28.1 When do you have responsibility for the goods? Risk, not ownership, passes to you on delivery.

28.2 When will the goods be yours?

Property in and title of the goods shall not pass to you until we have received payment and we are in receipt of cleared funds for the full price of the goods and all other goods agreed to be sold by us to you for which payment is then due. Until such time as payment has been made in full you shall hold the goods as our fiduciary agent and bailee and shall indemnify us against any loss, deterioration or damage howsoever caused and you must ensure that the goods are properly stored, protected, insured & identified as our property. We reserve the right to reclaim items not paid for in full.

28.3 Until such time as the title in the goods passes to you (and provided the goods are still in existence and have not been resold) we shall be entitled at any time to require you to deliver the goods to us and if you fail to do so forthwith we and or our agent shall be permitted to enter upon any premises whatsoever and wheresoever belonging to you or any other third party wheresoever and whatsoever where the goods are stored and repossess those goods.

28.4 You shall not be entitled to pledge or in any way charge by way of security for any indebtedness any of the goods which remain our property but if you do so all moneys owing by you to us shall (without prejudice to any other right or remedy we may have) forthwith become due or payable.

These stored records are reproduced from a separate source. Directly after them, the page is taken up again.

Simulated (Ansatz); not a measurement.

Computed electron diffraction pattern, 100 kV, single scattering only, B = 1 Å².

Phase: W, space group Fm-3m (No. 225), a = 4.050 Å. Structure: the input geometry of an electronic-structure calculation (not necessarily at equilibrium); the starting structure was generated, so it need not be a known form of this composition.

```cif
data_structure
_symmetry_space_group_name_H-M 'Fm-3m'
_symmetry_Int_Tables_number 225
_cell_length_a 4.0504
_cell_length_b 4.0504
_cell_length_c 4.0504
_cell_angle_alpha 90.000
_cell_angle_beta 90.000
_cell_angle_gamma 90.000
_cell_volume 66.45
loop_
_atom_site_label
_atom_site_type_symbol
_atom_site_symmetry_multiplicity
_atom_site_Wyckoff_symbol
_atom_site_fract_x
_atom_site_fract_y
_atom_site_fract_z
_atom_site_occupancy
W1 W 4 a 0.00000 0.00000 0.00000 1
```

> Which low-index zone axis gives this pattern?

28.5 Save as otherwise stated therein the provisions of this Clause 28 shall survive termination of this contract for any reason and in particular but without limitation by us by the acceptance or repudiation of this contract by you.

29. Passing of Property

29.1         Property in the Goods will not pass to the Customer and the full legal and beneficial owner ship of the Goods will remain with the Company until the earlier of the date upon which:

29.1.1      payment is received in full for all of the Goods and Services provided to the Customer under this and any other Contract;

29.1.2      the Customer sells the Goods to its Customers by way of bonafide sale at full market value.

29.2         Until property in the Goods has passed to the Customer in accordance with Clause 29.1 the Customer will:­

29.2.1      maintain all appropriate insurance’s and supply the Company with evidence of such insurance on demand. If any loss or damage occurs while the Goods remain the property of the Company the Customer will immediately on receipt of any insurance monies, remit to the Company the full purchase price of the Goods lost or damaged less any part already paid;

29.2.2      keep the Goods properly stored and protected and readily identifiable as the Company’s property;

29.2.3      hold the Goods as the Company’s fiduciary agent and bailee.

29.3 If the Customer sells the Goods in accordance with Clause 29.2.1:-

29.3.1      the Customer will as between itself and its purchaser self as principal and not as agents but as between the Company and the Customer the Customer will be deemed to act as the agent of the Company;

29.3.2      the Customer will immediately upon receipt of the proceeds of sale and whether or not payment has become due for the Goods or Services supplied, remit to the Company the full purchase price less any part which has already been paid;

29.3.3      the Customer will hold the proceeds of sale on trust for the Company and (if required to do so in writing by the Company) transfer the proceeds of such sale into a joint bank account nominated by the Company in the names of the Company and the Customer and not until the Company has received payment in full will the Customer be entitled to transfer any profit to any other account.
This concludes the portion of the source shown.